Bogus email orders - how to spot them

Received an email from a 'Lucy Courtney' working forLindsey and Richard Cpmpany in Manila. They were interested in some of my work for their stores and requested a website or mailing list of available work. Already was finding this a bit odd as most people access me via my site but played along and sent a list. They oredered two paintings requesting that I use their shipping company and assuring me they would pay for the paintings with a credit card. This was odd - they hadn't even asked to see what the paintings looked like and no one in their right mind would do that so the alarm bells were ringing big time. But, there's always that 1% chance that they may have been genuine, so I replied sending them an invoice for credit card payment and insisting on an emailed copy of the front and back of their credit card. (They could have a number of another persons card that they might have stolen.) I also insisted that if they wanted to use their shipping company, that they paid them direct and not, as they had requested, get me to do so.
This is where the scam was. I would be conned into paying shipping costs to a bogus company upfront and the payment to me would either not be made or would be fraudulent.
So just be aware. These guys were pretty dumb, the next lot may be wiser!
So lesson - be wary if:
  1. The email sounds vague, such as" we are interested in your work for our stores..."Any would be buyer would know about you and your work and be more specific.
  2. If they request using their couriers/fright company unless they pay them, don't.
  3. If they seem dodgy insist on a back and front copy of their credit card.
  4. If they dangle large payment promises and seem in a rush to get the transaction happening.
  5. They get otherwise when you don't roll over for their requests
  6. They don't ask you to send an image of the work they have just requested
  7. Sadly certain countries get me worried upfront as we've had bad experiences in the past :Montenegro, Nigeria and the Phillipnes are a few I'd avoid.

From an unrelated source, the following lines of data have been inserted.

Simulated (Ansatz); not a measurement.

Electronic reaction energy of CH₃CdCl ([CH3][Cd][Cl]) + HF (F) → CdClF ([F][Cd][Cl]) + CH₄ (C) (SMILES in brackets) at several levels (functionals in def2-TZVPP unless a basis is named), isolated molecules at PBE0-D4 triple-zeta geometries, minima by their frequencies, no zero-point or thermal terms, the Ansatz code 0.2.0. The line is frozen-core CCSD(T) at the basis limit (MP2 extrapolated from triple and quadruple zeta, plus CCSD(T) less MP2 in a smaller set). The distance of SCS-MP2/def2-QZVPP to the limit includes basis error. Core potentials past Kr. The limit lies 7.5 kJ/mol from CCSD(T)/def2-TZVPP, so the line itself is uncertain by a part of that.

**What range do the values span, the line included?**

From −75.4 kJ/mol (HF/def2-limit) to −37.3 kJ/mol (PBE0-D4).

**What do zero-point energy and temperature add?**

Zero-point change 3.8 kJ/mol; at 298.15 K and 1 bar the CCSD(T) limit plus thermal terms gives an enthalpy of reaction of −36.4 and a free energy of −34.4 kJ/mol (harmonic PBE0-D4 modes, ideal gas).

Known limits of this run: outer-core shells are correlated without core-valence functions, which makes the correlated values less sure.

  8. Don't be afraid to offend them with security questions - if they are genuine buyers they will understand your vulnerability
  9. If they appear to have overpaid you and then ask you to use the balance to buy a computer etc to send with the work refuse to do so. Chances are the payment will bounce in a couple of days and you'll be left minus paintings and a computer.
  10. Check on where they first saw your work, what interested them about it etc. If they can't answer these questions, then end the correspondance.